Cuffs is a bit unusual for a police drama, it mixes a fairly light tone with some quite serious story lines. It's realistic and fast-paced but it generally isn't gritty. There's a lightness that reflects its summer-in-Brighton setting.
Once you watch several episodes back-to-back, you start to notice how the focus isn't on the crimes themselves but the people who deal with them. The characters' backgrounds and personal situations develop over the series, and by the end we can see changes in how they relate to each other. It's not a soap, but it has the same idea of presenting characters we can relate to in various ways and finding ourselves attached to them, and that's what keeps you wanting more. The episodes also make connections between the disparate characters and crimes in a way that you wouldn't expect, overlapping one theme with another. Some of these connections are a bit "blink and you'll miss it", but when you re-watch this comes across quite well.
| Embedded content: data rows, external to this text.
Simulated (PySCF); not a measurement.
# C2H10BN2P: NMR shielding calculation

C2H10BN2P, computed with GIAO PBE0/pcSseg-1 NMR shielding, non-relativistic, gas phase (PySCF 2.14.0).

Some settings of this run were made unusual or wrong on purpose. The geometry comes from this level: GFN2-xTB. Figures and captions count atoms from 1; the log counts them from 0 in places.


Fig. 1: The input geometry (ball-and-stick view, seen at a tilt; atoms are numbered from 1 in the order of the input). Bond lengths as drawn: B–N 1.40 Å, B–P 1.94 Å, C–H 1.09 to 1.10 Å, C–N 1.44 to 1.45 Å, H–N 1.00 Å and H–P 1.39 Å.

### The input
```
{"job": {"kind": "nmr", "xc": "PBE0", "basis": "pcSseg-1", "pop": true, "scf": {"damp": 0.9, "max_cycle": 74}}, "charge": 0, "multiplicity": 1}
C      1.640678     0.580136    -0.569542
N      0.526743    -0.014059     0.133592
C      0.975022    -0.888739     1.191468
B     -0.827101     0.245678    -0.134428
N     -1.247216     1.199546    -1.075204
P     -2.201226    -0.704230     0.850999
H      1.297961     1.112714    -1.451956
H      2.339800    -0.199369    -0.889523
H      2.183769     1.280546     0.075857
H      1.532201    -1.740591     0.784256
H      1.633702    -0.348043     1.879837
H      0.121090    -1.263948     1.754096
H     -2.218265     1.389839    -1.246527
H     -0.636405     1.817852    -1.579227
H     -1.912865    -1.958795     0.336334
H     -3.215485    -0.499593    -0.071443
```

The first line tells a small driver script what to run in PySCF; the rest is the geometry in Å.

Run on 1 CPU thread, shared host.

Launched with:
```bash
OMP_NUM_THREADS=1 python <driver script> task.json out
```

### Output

The cast work very well together, it's a good and balanced ensemble. The interplay between Moffat and Hawkins for example really makes us feel they have been working together for ages, it feels very natural when they have to help each other with problems outside work as well. Prager and Moretti's police constables are another good "double act", thoroughly enjoying their job despite having very different personalities.
Paul Ready deserves a special mention for his portrayal of DI Kane, a very strange man indeed who is simultaneously harsh and vulnerable. His is perhaps the most intriguing character of all despite having relatively few scenes, because Ready seems to be able to give all of his lines a depth beyond what they are on paper, as if there is far more unspoken than spoken. At first he seems not to care, but the indifference turns out to be an obsession with doing his job as well as he can despite his difficulty with socialising. He makes us want to know what makes him tick, and hopefully there will be a second series where we find out more.